A fun weekend diversion: BCD addition on the GPU

BCD (binary-code decimal) is a method of performing decimal arithmetic by storing each decimal digit in a tetrade of bits, colloquially referred to as a nibble. It used to be quite common in commercial data processing and I even recall using BCD-based floating-point arithmetic in the early 1980s.

Some 25 years ago I wrote some code for BCD integer addition to demonstrate conclusively that it was safe to remove BCD support instructions from a particular instruction set architecture. While it was pretty obvious, it is always good to have some concrete demonstration at hand. This weekend I was reminded of this by a thread on Stackoverflow, so I figured I should take a look to see how it would pan out on the GPU.

Constructing BCD addition on top of regular binary addition is conceptually fairly trivial. When summing two source nibbles one temporarily adds 6 to force carry-propagation between nibbles. At the end one subtracts 6 from all nibbles that did not produce a carry-out to the next higher nibble.

My approach in 1999 was to detect the carry propagation by the effect it has on the LSB of the next higher nibble. It is trivial to determine the value of the LSB after addition as the Exclusive-OR of the LSB of the two source operands. If the LSB of a nibble has a different value after addition, a carry-in from the nibble below it must have occurred. This works straightforward and quite efficiently with the minor issue of capturing the carry-out from the most significant nibble, which is supposed to propagate to the next higher 8-digit chunk.

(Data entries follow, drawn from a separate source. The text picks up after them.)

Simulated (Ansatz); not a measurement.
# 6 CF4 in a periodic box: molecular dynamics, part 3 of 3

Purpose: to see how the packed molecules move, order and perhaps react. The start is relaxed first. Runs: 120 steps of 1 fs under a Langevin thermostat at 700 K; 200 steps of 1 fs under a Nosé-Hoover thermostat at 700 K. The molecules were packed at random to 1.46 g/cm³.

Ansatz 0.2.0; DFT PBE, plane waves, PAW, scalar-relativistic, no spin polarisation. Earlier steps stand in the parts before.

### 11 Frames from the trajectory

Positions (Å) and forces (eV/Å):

When Knuth published volume 4a of The Art of Computer Programming in 2011, I noticed that he proposed a different method of nibble carry detection, by considering the MSB of each nibble of both sources as well as the sum. It turns out the functional relationship maps to the majority-of-3 function (which Knuth prefers to call the median), and as I have demonstrated previously in this forum, modern GPUs are able to map this operation to a single LOP3 instruction which can implement any logical function of three inputs. Using the majority-of-3 operation also makes for very concise and elegant code.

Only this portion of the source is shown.